Published on August 7th, 2014 | by Sandy Dechert2
2013 EIA Stats Show Oil Price Stability Based On News, Not Supply
August 7th, 2014 by Sandy Dechert
Let’s start this analysis with the 2013 figures for the United States (right). In general, the oil export/import status looks better for the US than it has in a long time. Although the US is a major oil producer, it has been an even heavier oil consumer, importing millions of barrels per day of oil from more than 40 countries.
Last year, the US imported 7.7 million bpd of crude oil, according to the Energy Information Administration. This represents an improvement, about 23% less than in 2008, reflecting the early direction of President Obama’s policies and the success of an increased focus on natural gas by oil and gas companies.
For the American economy, even better news arrived in 2013 about petroleum and petroleum product. The US exported 3.6 million bpd of finished products like diesel, gasoline, and jet fuel. Compared to 2.1 million bpd of product imports, this amount gives the US a 1.5 million bpd net balance.
Another way to look at this, though, is that the US is contributing that much more from sales to the greenhouse gases that propel climate change.
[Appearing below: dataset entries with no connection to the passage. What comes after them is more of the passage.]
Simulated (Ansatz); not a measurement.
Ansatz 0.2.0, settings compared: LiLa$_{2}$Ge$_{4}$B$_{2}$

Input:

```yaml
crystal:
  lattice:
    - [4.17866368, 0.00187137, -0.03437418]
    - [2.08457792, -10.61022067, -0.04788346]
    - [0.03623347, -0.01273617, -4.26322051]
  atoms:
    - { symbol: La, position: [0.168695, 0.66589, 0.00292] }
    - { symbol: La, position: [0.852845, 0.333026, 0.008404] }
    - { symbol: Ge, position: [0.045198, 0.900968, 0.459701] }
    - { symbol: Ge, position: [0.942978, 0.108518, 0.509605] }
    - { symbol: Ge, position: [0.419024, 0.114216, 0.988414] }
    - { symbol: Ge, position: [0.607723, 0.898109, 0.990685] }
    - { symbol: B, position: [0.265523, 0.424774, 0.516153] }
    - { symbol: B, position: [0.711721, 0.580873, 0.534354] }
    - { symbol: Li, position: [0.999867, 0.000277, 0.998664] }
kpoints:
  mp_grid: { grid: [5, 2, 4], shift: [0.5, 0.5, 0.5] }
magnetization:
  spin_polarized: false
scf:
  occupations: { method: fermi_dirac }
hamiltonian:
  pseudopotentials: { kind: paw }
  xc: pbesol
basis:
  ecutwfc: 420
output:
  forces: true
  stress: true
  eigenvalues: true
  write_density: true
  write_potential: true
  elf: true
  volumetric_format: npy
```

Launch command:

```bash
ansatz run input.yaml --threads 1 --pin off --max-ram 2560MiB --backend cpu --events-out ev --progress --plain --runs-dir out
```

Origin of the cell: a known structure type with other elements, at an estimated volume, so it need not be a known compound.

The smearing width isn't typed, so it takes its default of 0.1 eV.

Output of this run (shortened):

As you can see, Canada remains the biggest supplier of crude to the US. Purchases from the North made up a third of US crude oil imports (2.6 million bpd). This amount represents a 66% increase in imports from Canada over the past 10 years, according to Robert Rapier of energytrendsinsider.com.
Of the 7.7 million bpd of total crude oil imports, 45% (3.5 million bpd) came from OPEC countries last year, with Saudi Arabia the largest OPEC supplier at 17% of the US total. A little over half of US imports come from these two nations.
EIA’s latest monthly Market Prices and Uncertainty Report, which supplements the Short-Term Energy Outlook, attributes the slight crude oil price increase from mid-June largely to tensions in Iraq, the sixth-largest of the top ten producers for the US. Rapier gives a brief explanation of why events in Iraq affect US oil prices, and those of every other nation:
“Over the past eight years, while Iraqi oil production was increasing by 1.3 million bpd, global oil consumption has increased by 6.9 million bpd. The increases in production in Iraq, along with the even greater production gains in the US, have struggled to keep up with rising demand. This has meant little spare capacity in the system, and with a globally traded commodity like crude oil, potential disruptions in supply make traders nervous and they bid prices higher.”
Even if we imported no oil from Iraq, he adds, with supply and demand in such tight balance, “oil that might be removed from the global supply tends to have a disproportionate impact on the price.” Canada’s record-high gasoline prices reflect this dichotomy.